Fannie Mae Reveals Top Multi-Family Lenders
- May 06, 2011
May 5, 2011
By Barbra Murray, Contributing Editor
Fannie Mae has released the list of its top multi-family loan originators through its delegated underwriting and servicing program for 2010, which turned out to be a good year. Performance hit a higher level in 2010, with the 10 lender partners each contributing a minimum of $870 million in loan volume, compared to 2009’s minimum of $700 million.
Through its 23-year-old DUS program, Fannie Mae and its lender partners facilitate financing across the multifamily sector, although, approximately 91 percent of the residential units are designated as affordable housing. Wells Fargo Bank N.A. took the number one spot on the government-sponsored enterprise’s 2010 list of leading originators, with DB Mortgage Services L.L.C. and Walker & Dunlop L.L.C. coming in at number two and three, respectively.
“Multi-family fundamentals have come back a little stronger and a little quicker than most commercial real estate property types,” Jeff Burns, senior vice president with Walker & Dunlop, told CPE. “The existence of Fannie Mae and Freddie Mac has been a boon for multi-family owners in their ability to provide financing throughout the economic downturn. They have allowed multi-family to avoid losses that have plagued other sectors, like office and retail, in recent years.”
Following Walker & Dunlop on the list are CBRE Multifamily Capital Inc., PNC Bank National Associations, Arbor Commercial Funding L.L.C., and Prudential Multifamily Mortgage Inc. And rounding out the group are CWCapital L.L.C., M&T Realty Capital Corp. and Greystone Servicing Corp. Inc.
Together, Fannie Mae and the lenders in 2010’s leading loan origination positions made $16.9 billion in debt financing available for the apartment market through approximately 2,300 multi-family mortgage loans involving 306,000 rental units. Walker & Dunlop’s contribution last year included a $45.6 million loan on The Presidio, a 432-unit, garden-style apartment complex in Fremont, Calif.; and a $28 million acquisition loan for the 328-unit Century Legacy Village, a Class A rental community in Plano, Tex.

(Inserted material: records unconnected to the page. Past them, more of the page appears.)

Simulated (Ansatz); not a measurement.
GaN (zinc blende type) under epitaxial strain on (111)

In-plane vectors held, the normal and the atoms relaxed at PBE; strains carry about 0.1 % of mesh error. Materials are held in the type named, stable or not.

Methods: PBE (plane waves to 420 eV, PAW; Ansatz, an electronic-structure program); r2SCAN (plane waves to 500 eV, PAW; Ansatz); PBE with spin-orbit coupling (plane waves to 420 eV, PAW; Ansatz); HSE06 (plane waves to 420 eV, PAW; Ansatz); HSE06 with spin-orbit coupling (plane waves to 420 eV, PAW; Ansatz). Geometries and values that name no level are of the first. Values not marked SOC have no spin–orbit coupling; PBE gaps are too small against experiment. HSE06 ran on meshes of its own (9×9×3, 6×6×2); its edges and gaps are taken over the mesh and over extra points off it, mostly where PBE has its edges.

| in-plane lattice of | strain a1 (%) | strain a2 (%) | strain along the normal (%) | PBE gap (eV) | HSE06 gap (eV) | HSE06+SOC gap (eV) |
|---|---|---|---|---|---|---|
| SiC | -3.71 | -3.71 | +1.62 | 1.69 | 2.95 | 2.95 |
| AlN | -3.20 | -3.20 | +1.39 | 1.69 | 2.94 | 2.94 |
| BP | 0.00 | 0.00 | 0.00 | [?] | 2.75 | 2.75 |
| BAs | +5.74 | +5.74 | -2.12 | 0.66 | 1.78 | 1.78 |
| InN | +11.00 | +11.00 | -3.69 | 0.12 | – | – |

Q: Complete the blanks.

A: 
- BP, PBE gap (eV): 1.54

“We have had a little over two years as a fully integrated Fannie Mae/Freddie Mac lender after Walker & Dunlop acquired certain assets from Column Guaranteed L.L.C. to still be a nimble, non-bank owned multi-family lender combined with a national platform,” Burns noted. “The success of that combination is reflected in Fannie Mae’s national top 10 list of multi-family loan originators.”
Walker & Dunlop advanced from fifth on the list in 2009 to third in 2010. And there may very well be ample opportunity for many lenders to move closer to the number one position in 2011. “Fannie Mae and Freddie Mac are starting to lend more aggressively as they see NOIs stabilize and even grow in some markets,” he said. ” While some capital sources are starting to come back to the market, Fannie Mae and Freddie Mac still provide the most leverage at the lowest fixed rates for most property owners.”